1920s, 3/4, Erich von Stroheim, Review, Romance

The Merry Widow

Based on an operetta by Franz Lehar, The Merry Widow is Erich von Stroheim working in a similar space as his contemporary Ernst Lubitsch (who made his own version of the same story nine years later). von Stroheim doesn’t have the same light touch as Lubitsch, but he was a graceful, detailed, and ornate filmmaker who tried for deeper emotions. The material isn’t the same kind of source of deep emotions as something like the novel McTeague that inspired von Stroheim’s Greed, but the director does manage everything well in his own way, providing an entertaining, if light, look at love and royalty in an invented Central European nation.

Prince Danilo Petrovich (John Gilbert) is second in line for the throne of Monteblanco, and he’s having fun. He’s a military man and womanizer who likes to pursue romantic conquests whenever he’s not leading his troops out on maneuvers. His cousin, the Crown Prince Mirko (Roy D’Arcy), is a sniffling worm of a man who is determined to punish a subordinate officer when he finds pigs near his hotel. At this same hotel comes a dancing troupe led by Sally O’Hara (Mae Murray), a pretty dancer who immediately catches Danilo’s eye. He orders his men to help him hide his identity as a prince to help seduce the pretty Irish lass, and it steadily works on her. She grows in affection towards him, and he does the same to the point where they do genuinely fall in love with each other. Over the objections of the Crown Prince, King Nikita I (George Fawcett), and Queen Milena (Josephine Crowell), the Prince plans a wedding with Sally, but he gets talked out of it with talk of duty to the state. Broken hearted, Sally accepts the marriage proposal of the wealthy Baron Sadoja (Tully Marshall) who dies on their wedding night, leaving her incredibly wealthy with Monteblanco money and a year to grieve.

von Stroheim is one of those storytellers that really puts in the effort early in his films to really establish and round out characters. In Greed the storytelling was broad enough to create all of the supporting cast, but in The Merry Widow the storytelling is more tightly focused around the two main characters. Those two, Danilo and Sally, end up quite well realized especially at the hands of Gilbert and Murray. Gilbert has a great moment where he has to quietly accept that Sally doesn’t want him, and Gilbert just stares off, crestfallen. It’s one of the most effective emotional moments in the film. Murray is also quite good, though she has the one “big silent acting” moment of the film where she rends off all of her clothes in anger at the news that Danilo won’t marry her. Outside of that moment, though, she’s really good. She’s something of an cynic at the beginning, watching Danilo try to woo her, and carries that over in a different form in the film’s second half when she comes back from her year in seclusion and some time in Paris, decked out in jewels and ready to return to Monteblanco in style.

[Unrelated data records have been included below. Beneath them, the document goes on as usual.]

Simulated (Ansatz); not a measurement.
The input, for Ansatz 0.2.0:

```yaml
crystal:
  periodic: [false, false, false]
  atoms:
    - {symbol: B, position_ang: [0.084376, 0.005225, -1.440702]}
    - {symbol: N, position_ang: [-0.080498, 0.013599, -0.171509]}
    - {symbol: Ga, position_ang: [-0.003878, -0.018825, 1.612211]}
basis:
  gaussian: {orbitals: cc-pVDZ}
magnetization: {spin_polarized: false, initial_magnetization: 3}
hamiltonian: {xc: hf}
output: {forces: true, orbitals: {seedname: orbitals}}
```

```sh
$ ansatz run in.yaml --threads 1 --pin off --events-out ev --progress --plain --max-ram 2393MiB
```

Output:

This second half of the film is the real meat. The first half was just the setup, and the second half is where the work establishing everyone in the first act comes to fruition. The big sequence of the second half is around a ball designed to introduce Sally to Moneblanco society where Mirko starts his plans to marry Sally for her money. There are a pair of great closeups where Sally vanishes from the frame, leaving only her jewels twinkling against the light. She ends up playing up her attraction to Mirko in order to wound Danilo, and I was kind of surprised at how things were playing out for a time. There was a surprising amount of earned pain. It wasn’t deeply moving, but it was working.

And then its finale wraps everything up in a nice, melodramatic bow where everyone good is happy and everyone bad gets their comeuppance. It’s nice, but there seemed to be a darker undercurrent working that suddenly got snuffed out.

 After the expansive and epic Greed, The Merry Widow is a much less ambitious film that von Stroheim handles well. He overspent like always, added a fair amount of sex, and apparently changed some libretto enough to anger MGM enough to decline to ever work with von Stroheim ever again. It’s really too bad that von Stroheim had such problems working with other people (the tales of him clashing with Mae Murray were part of the whole package as well) and couldn’t control his budgets, because he really was a quality filmmaker. The ambition he showed in terms of physical productions was really incredible while he could manage very good performances from actors and tell convincing stories. The Merry Widow might not be one of the great silent films, but it is a very nice one nonetheless.